Ambisonic Spatial Transformations

Introduction

In this example, you learn how to apply spatial transformations to an ambisonic signal. Specifically, you apply the following effects:

Mirroring against the three cartesian axes.
3D rotation (roll, pitch and yaw).

You apply the effect by computing a transformation matrix, T, and applying it when you decode the signal.

The decoded ambisonic signal can be expressed as:

$Y = X . T . D$ , where:

X is the M-by-N ambisonic encoded signal, where M is the signal length, $N = {(1 + order)}^{2}$ , and order is the ambisonic order.
D is the N-by-L ambisonic decoder matrix, where L is the number of loudspeakers.
T is the N-by-N transformation matrix, which depends on the applied effect.

Mirroring

Mirroring an ambisonic signal with respect to a plane in space is achieved by taking advantage of the inherent symmetry of the spherical harmonics forming the encoding and decoding matrices. You compute the transformation matrix by sign-inverting channels associated with odd-symmetric spherical harmonics [1].

Up-Down Mirroring

Create Transformation Matrix

You achieve up-down mirroring by inverting the signs of odd-symmetric spherical harmonics with respect to the plane defined by z=0. This is equivalent to multiplying each harmonic by ${(- 1)}^{m + n}$ , where n is the degree of the harmonic, and m is the index of the harmonic (see section 5.2.1 in [1]).

Assume the ambisonic order is equal to 2. The transformed coefficients are computed as follows.

order = 2;
cUpDown = zeros(1,(order+1)^2);
count = 1;
for n=0:order
    for m=-n:n
        cUpDown(count) = (-1)^(n+m);
        count = count+1;
    end
end

The transformation matrix is the diagonal matrix formed by these coefficients.

TUpDown = diag(cUpDown);

Verify Transformation

To verify this transformation, encode a sound source at known azimuth and elevation angles (in degrees).

azi = 30;
ele = 45;
source = [azi ele];
E = ambisonicEncoderMatrix(order,source);

Decode the ambisonic signal into a 4th degree t-design loudspeaker setup [2].
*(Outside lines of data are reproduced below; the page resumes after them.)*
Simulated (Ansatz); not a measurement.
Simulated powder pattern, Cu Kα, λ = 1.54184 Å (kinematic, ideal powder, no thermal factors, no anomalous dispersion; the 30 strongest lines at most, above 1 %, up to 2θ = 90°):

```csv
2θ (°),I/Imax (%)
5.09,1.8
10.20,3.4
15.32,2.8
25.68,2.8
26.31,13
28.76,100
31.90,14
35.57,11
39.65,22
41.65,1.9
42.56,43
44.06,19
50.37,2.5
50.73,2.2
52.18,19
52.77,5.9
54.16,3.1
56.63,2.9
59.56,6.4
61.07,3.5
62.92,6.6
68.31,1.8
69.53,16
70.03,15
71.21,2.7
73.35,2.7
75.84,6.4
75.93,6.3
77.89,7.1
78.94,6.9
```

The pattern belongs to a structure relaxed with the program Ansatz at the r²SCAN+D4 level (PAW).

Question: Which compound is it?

Get the cartesian coordinates of the t-design.

loudspeakerXYZ = getTDesign();

Plot the loudspeakers in space.

figure
k1 = convhull(loudspeakerXYZ(:,1),loudspeakerXYZ(:,2),loudspeakerXYZ(:,3),Simplify=true);
trisurf(k1,loudspeakerXYZ(:,1),loudspeakerXYZ(:,2),loudspeakerXYZ(:,3),FaceColor="cyan")
axis equal
xlabel("x (m)")
ylabel("y (m)")
zlabel("z (m)")

Figure contains an axes object. The axes object with xlabel x (m), ylabel y (m) contains an object of type patch.

Convert the loudspeaker cartesian coordinates to spherical coordinates.

loudspeakerSph = zeros(size(loudspeakerXYZ,1),2);
[loudspeakerSph(:,1),loudspeakerSph(:,2)] = cart2sph(loudspeakerXYZ(:,1),loudspeakerXYZ(:,2),loudspeakerXYZ(:,3));
loudspeakerSph = 180*loudspeakerSph/pi;

Design the decoding matrix.

D = ambisonicDecoderMatrix(order,loudspeakerSph);

Decode the ambisonic signal while applying the up-down transformation.

Y = E*TUpDown*D;

Scale the loudspeaker direction vectors by the respective decoded gains and combine them to get the equivalent decoded sound direction.

rV = Y.^2*loudspeakerXYZ;
[azi1,ele1] = cart2sph(rV(1),rV(2),rV(3));
azi1 = 180*azi1/pi;
ele1 = 180*ele1/pi;

Display the azimuth and elevation values of the original and decoded signal. As expected, the azimuth value is unchanged, and the elevation's sign is flipped, which indicates mirroring with respect to the horizontal (z=0) plane.

fprintf("Original source: [%f, %f]\n",azi,ele)

Original source: [30.000000, 45.000000]

fprintf("Decoded source (up-down): [%f, %f]\n",azi1,ele1)

Decoded source (up-down): [30.000000, -45.000000]

Left-Right Mirroring

You achieve left-right mirroring by inverting the signs of harmonics where m<0 (see section 5.2.1 in [1]).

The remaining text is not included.